When I wander the streets of an attractive old town I am drawn to those places within it in which time seems to have been let off its leash. Places like the corner of a garden that is left as an offering to Pan, a concession to chaos, an allotment that allows for regeneration.
Finding these places in a quiet old town gives me a small sense of what finding Shakespeare’s Cardenio might be like for a bibliophile, particularly if such a play is found buried beneath later layers in a palimpsest. There are layers of history to read in these places, endless stories that will no longer be told aloud, but which can be read by the practiced eye, and which invite the curious viewer to imagine and explore.
This old place – is it coming or going? I know it’s not a very clear image – my pinhole lens affords little in the way of crispness. I still can’t quite make out what this sign used to say, but it might be easier to do so through this representation than while standing and looking directly at it from the other side of the street. Sometimes the introduction of noise on top of signal can actually make it easier to decipher meaning.

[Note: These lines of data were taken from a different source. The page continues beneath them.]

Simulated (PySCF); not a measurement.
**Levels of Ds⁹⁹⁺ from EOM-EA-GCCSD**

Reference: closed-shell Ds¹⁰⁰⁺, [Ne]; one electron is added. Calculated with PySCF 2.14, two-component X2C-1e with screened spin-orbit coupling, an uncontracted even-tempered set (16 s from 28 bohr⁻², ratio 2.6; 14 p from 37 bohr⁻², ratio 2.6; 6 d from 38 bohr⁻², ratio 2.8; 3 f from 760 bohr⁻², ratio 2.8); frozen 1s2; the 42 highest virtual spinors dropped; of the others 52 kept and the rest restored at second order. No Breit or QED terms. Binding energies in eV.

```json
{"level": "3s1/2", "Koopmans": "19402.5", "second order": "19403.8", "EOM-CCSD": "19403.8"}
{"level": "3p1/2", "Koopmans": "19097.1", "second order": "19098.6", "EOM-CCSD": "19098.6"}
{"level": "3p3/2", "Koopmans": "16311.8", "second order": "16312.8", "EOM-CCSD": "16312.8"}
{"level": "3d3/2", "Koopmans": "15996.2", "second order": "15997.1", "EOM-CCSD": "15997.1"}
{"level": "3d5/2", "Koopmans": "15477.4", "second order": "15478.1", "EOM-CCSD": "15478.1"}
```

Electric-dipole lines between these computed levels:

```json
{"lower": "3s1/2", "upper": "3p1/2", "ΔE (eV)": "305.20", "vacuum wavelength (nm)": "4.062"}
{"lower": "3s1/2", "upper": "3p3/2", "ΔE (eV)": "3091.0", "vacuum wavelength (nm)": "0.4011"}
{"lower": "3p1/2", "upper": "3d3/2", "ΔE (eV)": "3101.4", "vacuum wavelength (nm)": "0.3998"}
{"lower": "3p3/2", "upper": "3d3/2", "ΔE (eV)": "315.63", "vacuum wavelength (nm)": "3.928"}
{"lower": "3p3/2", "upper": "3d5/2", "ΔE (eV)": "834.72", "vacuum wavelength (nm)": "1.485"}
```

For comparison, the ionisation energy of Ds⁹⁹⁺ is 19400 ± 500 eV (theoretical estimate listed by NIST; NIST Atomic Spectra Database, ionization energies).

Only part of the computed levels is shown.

Regardless of what this building once was, what it was home to, it has clearly seen better days. It is in an obvious state of disrepair. And yet, walking around the corner to the right, to the side facing US 501 Business not far from the center of town, there are clear indications that there is one in the oven – the yeast has risen behind this dilapidated grey wall, and soon enough a bakery will be born.
This scene then is just another case of small town enantiodromia, the process whereby things at their extremes become their opposites. This is a real dynamic that is all around us.
Soon enough it will be autumn in the Northern Hemisphere, and we will turn the corner of the fall equinox toward the winter solstice, the point at which summer begins its inexorable return. Funny how that happens right at the very outset of winter, isn’t it?
The seed of one polarity is contained in the fullness of the other. Flow is what happens as we cycle back and forth through the cycle – life and death, death and rebirth. Hard to tell if it’s coming or going.